Integrating geonames.org

Relating places to a Geonames identifier can be seen as a way to prepare the merge of historical data with Wikidata.
Places expressed with a string are ambiguous because orthograph vary from one source to another (typos, abbreviations, truncated names, misspelling...). An id is needed to handle places by program.
G5 uses two ways to do associate data to Geonames : a local database and geonames.org web service.
In both cases, code can be developed to better the matching between Gauquelin data and geonames.

Local database

The program uses geonames data stored in a local postgres database, as done by the program located at github.com/tig12/geonames2postgres.
You need to :
  • have postgres installed on your machine,
  • in config.yml, put the correct values in the geonames / postgresql section,
  • run geonames2postgres.py for each country.
    Gauquelin5 needs :
    python geonames2postgres.py BE
    python geonames2postgres.py CH
    python geonames2postgres.py DE
    python geonames2postgres.py DZ
    python geonames2postgres.py FR
    python geonames2postgres.py IT
    python geonames2postgres.py LU
    python geonames2postgres.py MA
    python geonames2postgres.py MC
    python geonames2postgres.py NL
    python geonames2postgres.py US
    
The interest of a solution with data stored in a local database comes from the possibility to make lots of requests without worrying about the limitations of distant calls.
For the moment, this has been used to try a quite restrictive matching :
  • CY (country code) must be exactly the same.
  • C2 (département in France, State in the USA, Province in Italy...) must be exactly the same.
  • The "slug" must be exactly the same (the slug is a name with all letters lowercased, accents removed and all non alpha-numeric characters converted to hyphen ; eg the slug of Saint-Jean de Védas is saint-jean-de-vedas).
This gives low matching rates but prevents accidental association to wrong geonames ids.
This is used in serie A, E1 and E3 (step addGeo).
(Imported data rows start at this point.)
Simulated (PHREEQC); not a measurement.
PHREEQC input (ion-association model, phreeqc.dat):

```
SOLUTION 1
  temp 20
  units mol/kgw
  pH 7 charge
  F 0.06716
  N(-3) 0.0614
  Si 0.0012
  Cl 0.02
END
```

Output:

Better matching rates could be obtained using approximate string matching (like Levenstein), but this may need human validation to prevent wrong associations.

Geonames web service

This has been used for file D6, which doesn't contain place name. The question asked to the web service is "given a longitude and a latitude, give me a place name (reverse geocoding). This gives very poor results for place names, but was useful to restore the country, see page on file D6.

Here also, approximate matching could be tried to get better results.

Note : this kind of request could be done on local database, the only reason to use the web service is to avoid coding something that already exists.